The Balancing Act
As an employee retention speaker and employee retention author, the topic of work/life balance always comes up without fail. This is one of the advantages of being older. I am able to look back at how it was when my dad worked in corporate America in a leadership role in an automotive company. Everyone talks about how we drive people harder than we have ever driven people before and that work/life balance has disappeared. Well, when I look back at the “good old days” I can honestly say my dad had no work/life balance back in the 50s, 60’s or 70s. My old man worked his ass off. If you were in a leadership or professional role, that is what was expected of you. He left home early, worked late, went into the office on Saturday’s and sometimes on Sunday. He often brought “paperwork” home in his briefcase and worked after dinner. He had no work/life balance. We also had only one car and one television.
So, in retrospect, he had no work/life balance. He worked, and my mom stayed home and raised me and my brother. I can never remember my dad making it to my wrestling matches at all or to my track meets. Dad worked. Then when I was in middle school, my mom started working as a teacher in a public school. So, they both worked. When mom came home(she didn’t work quite as late as dad) she made dinner and helped us with homework. When dad got home, she warmed dinner up for him. I didn’t see mom having a work/life balance except that some of her time was spent “working” helping us kids. Oh, and the yard work still got done by dad until my brother and I were old enough to do it for dad.

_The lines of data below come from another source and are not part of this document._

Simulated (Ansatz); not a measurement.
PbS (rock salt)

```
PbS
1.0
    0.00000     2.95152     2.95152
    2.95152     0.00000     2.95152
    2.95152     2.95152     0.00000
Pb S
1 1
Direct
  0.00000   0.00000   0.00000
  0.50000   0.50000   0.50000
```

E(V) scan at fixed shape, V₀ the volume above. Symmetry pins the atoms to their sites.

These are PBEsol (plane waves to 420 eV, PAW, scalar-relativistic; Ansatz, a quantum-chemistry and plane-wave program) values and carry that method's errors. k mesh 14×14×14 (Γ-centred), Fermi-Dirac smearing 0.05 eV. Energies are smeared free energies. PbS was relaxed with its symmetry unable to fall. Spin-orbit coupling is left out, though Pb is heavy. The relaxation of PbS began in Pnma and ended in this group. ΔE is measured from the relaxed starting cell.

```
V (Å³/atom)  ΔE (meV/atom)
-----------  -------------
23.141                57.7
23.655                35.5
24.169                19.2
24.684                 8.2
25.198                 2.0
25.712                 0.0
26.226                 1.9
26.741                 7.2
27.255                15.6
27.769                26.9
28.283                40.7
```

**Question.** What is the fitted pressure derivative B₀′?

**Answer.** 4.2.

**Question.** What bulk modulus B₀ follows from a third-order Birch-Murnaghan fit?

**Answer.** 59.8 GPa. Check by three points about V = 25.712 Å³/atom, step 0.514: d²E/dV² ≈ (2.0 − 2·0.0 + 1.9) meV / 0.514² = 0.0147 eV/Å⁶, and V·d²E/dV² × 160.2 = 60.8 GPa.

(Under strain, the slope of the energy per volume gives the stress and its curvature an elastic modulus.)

Now, when I look at today’s situation, I remember working in private industry before I went into business for myself. I left early, worked late, but I ALWAYS would sneak out to watch my son’s wrestle or my daughter play fast pitch softball…ALWAYS…provided I wasn’t traveling but I tried to adjust travel so I could catch their matches or games. So, I guess not much has changed, oh yeah, that’s right, I traveled a hell of a lot more than dad as companies went international or had plants in multiple locations. Dad stayed in one place and worked as many hours as I did because the plants were much bigger and in a single location. I worked my ass off. The difference was that I had far more flexibility because I could catch up with correspondence via e mail at home in the evening or even when sitting at the matches or games on my handheld device. Dad sat at the table and did correspondence while mom graded papers from school.
And, my wife worked too. She was a waitress at night so she could watch the kids when they weren’t in school and then I would take over when she went to work. We split the homework help because she had to leave for work and I took over. The duties just shifted a little bit. We were like ships passing in the night. Hmmmmm…mom and dad got to do paperwork together at the kitchen table at least. My wife cooked dinner mainly because she is a LOT better cook and I did all the yard work until the kids got old enough to do it.
When this employee retention speaker and employee retention author looks back, there has always been a struggle for work/life balance if you want to be in a professional or leadership role. Companies aren’t going to pay you big money to enjoy your life. They pay you to work. That’s why I believe, work/life balance is about tradeoffs whether you are a man or a woman. If you want to have a life, you have to give something up and that means the money that comes with a leadership or professional role. It is really not about balance…it is about choices. Is that fair, no it’s not but that’s the way it is. If you want work/life balance, work part-time and live your life but if you want those two SUVs, a nice television or two or three, the ability to take nice vacations and to live in a big house, you better plan to give something up, and that something will probably be work/life balance.
P.S. It’s 4:30 AM when I am writing this blog because I have to hit the road at 8 AM for a speaking event. I will see my wife off to work, get in the car and drive 5 hours to my event and then drive 5 hours home. My wife will cook her own dinner after work and I will eat on the road. I will get back home at about 7 PM. That’s a 14-hour day. You have to love that work/life balance!